Hidden amongst the shrubs of one of Toronto’s best-loved parks lies a collection of architectural ruins – carved stones – recently identified as originating from the Toronto Custom House. Built in 1845, some historians have described it as one of Toronto’s most impressive buildings, but that didn’t save it from being demolished in 1919.
Despite their once high profile, the search to identify the origins of the ruins and, as it turns out, the many lives they’ve led since they first kept watch over the corner of Yonge and Front Streets until arriving at Dufferin Grove Park, was a surprisingly winding trail. A trail which touched on the history of cinema in Toronto, put me in conversation with local artists, archivists, park managers and even involved stories of Satan worshipping teenagers. Collectively, these stones represent a significant piece of our city’s lost architectural heritage, and a rare local example of one of nineteenth-century Ontario’s most prolific architects, Kivas Tully.

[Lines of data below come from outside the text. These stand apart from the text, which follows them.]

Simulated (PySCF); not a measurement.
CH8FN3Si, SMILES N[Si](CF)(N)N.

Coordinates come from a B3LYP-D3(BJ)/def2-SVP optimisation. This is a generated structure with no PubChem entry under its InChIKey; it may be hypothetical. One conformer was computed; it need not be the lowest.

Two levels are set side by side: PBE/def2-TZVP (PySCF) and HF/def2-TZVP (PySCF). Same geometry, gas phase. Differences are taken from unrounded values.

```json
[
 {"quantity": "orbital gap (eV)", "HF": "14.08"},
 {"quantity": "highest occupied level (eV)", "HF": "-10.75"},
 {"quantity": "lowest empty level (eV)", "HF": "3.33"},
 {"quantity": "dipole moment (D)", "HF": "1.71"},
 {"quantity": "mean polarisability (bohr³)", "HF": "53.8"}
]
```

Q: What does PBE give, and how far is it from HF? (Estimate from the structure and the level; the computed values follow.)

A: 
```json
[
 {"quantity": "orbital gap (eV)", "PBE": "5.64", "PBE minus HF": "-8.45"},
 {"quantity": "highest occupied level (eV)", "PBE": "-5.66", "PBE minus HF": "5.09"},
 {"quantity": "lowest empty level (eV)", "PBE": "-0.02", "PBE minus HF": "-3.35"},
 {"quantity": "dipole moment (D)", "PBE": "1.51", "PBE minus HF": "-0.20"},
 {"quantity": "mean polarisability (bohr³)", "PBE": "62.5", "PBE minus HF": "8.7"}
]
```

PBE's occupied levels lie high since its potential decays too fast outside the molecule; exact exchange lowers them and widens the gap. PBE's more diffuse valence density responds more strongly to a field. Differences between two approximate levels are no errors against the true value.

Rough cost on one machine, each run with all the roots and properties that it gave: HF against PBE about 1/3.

In 1844, Tully arrived in The Province of Canada from Ireland, gaining employment at the Toronto firm of John George Howard, one of Upper Canada’s first professional architects (he later donated the land that became High Park). Established on arrival, Tully immediately undertook several high-profile commissions. Along with the Custom House, he designed St. George the Martyr Church (ruined, just the steeple remains, but is now home to the Music Gallery at the southern edge of Grange Park) and the original Trinity College (demolished, now the site of Trinity-Bellwoods Park). After his 1868 appointment as the first official architect of the newly created Province of Ontario, Tully designed the still-surviving Courtroom Two in Osgoode Hall and the Mimico Asylum for the Insane (now Humber College Lakeshore), as well as being the supervising architect for the Ontario Legislature at Queen’s Park. It should be noted that many examples of Tully’s work outside the GTA remain standing including the St. Catharine’s Courthouse and the Trenton Town Hall.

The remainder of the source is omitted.